The network saw a surge in advertising interest for N.F.L. broadcasts this year. Bogusz attributed “a good portion” of the growth to sports betting ads.
“Overall, the volume is up among all advertisers, but that added to it as well,” he said. “I think it will continue to grow.”
Dan Lovinger, the executive vice president of advertising sales for NBC Sports Group, said on a conference call that the surge from sports betting operators was “reminiscent to when the fantasy category opened up.”
In 2015, FanDuel and DraftKings spent millions blitzing the airwaves with commercials to gain a larger audience for daily fantasy games, where fans pay an entry fee to assemble rosters of real football players to play against the rosters of other fantasy players.
The blitz worked. Sort of.
The campaigns attracted customers but also the attention of regulators and prompted complaints from viewers who grew weary of the repetitive advertisements. Both companies spent fortunes on lawyers and lobbyists and endured intact to pivot to sports betting.

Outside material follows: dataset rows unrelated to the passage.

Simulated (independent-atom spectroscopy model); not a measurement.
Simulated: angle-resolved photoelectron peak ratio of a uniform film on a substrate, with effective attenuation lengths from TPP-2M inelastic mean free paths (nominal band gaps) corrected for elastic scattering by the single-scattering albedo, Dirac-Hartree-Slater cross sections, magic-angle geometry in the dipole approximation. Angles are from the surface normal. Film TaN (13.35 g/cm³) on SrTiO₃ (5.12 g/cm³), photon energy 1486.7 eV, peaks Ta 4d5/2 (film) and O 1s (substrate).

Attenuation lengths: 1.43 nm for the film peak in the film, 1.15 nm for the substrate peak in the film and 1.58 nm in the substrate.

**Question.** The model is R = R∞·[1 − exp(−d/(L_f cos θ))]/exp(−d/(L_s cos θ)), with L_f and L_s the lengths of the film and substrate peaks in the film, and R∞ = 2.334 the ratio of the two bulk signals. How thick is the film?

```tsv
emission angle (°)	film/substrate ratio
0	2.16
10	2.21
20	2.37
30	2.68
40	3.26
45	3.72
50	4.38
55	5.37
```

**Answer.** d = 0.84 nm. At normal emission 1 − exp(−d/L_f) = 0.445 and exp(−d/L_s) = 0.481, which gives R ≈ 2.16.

The average amount of actual game action over the course of a three-hour broadcast of an N.F.L. game is about 11 minutes. Halpin said the league’s internal research showed that among its fans age 21 and older, roughly 20 percent were frequent sports bettors who were mostly young and male, and that another 20 percent — mostly women over 55 — were “active rejecters.”
To navigate this stark divide, as well as persuade those in the middle, the N.F.L. decided to limit sports betting ads to one per quarter along with a pregame and halftime spot — six in all per broadcast.